I need your help to clarify my understanding of following statement from Progarmming Guide.
In my understanding this occurs in following way.
Let us have the following code:
The first 1/4 warp executes “do_something”, then starts to read from global memory.
While first 1/4 is wating for data from global memory “do_something” statements are executed by second 1/4 warp, when is starts to read from global memory
another 1/4 warp executes “do_something” and so on…
And I am wondering what is the actual “thread structure” (i.e. warp, 1/4 warp, block etc.) which can be executed while another is waiting for memory data.
I think the idea is that the ‘hiding instructions in memory latency’ happens when one multiprocessor can schedule multiple blocks at the same time. A pipeline-like thing will then happen as one block is reading from memory, while another is busy doing arithmetic.
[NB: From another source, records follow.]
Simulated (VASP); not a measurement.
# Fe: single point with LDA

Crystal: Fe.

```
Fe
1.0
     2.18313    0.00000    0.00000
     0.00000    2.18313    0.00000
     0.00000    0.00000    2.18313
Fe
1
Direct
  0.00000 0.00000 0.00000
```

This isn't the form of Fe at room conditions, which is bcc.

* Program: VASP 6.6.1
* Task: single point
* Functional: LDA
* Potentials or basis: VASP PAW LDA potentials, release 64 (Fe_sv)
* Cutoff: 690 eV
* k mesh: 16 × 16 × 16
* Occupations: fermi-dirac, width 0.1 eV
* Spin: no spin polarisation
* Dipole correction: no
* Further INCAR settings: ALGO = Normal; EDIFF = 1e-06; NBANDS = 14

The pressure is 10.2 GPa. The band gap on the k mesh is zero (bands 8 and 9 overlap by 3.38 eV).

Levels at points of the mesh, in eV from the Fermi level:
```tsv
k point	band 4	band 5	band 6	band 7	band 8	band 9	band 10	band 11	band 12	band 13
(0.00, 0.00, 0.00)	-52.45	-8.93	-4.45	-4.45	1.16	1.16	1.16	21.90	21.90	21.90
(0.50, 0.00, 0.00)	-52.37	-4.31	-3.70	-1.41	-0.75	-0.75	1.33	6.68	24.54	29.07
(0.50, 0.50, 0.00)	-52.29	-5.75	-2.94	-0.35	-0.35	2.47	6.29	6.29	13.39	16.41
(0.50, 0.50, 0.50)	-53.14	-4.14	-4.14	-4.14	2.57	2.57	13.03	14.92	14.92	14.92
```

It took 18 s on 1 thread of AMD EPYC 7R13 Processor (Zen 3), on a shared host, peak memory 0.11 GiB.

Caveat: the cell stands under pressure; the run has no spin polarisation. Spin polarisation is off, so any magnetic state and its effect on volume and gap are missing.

The interleaving is not so much at the 1/4 warp level. It is at the warp and block level. To see how it works, you need to invert your example.
read a from global memory
b = f(a) // <-- only arithmetic instructions
write b to global memory
MANY of these warps can run concurrently on a multiprocessor. When all these are started up, they are all waiting on their “a” to be read in. As soon as the first “a” comes in, that warp starts executing the arithmetic instructions in the function f(). Other warps are still waiting for their “a”'s to be read in. Then the dance continues with many warps waiting for “a” while others are doing arithmetic. This is the interleaving the guide refers to. And the latency of the global memory is such that f() can contain 100’s of arithmetic instructions and still waste time waiting for memory to be read.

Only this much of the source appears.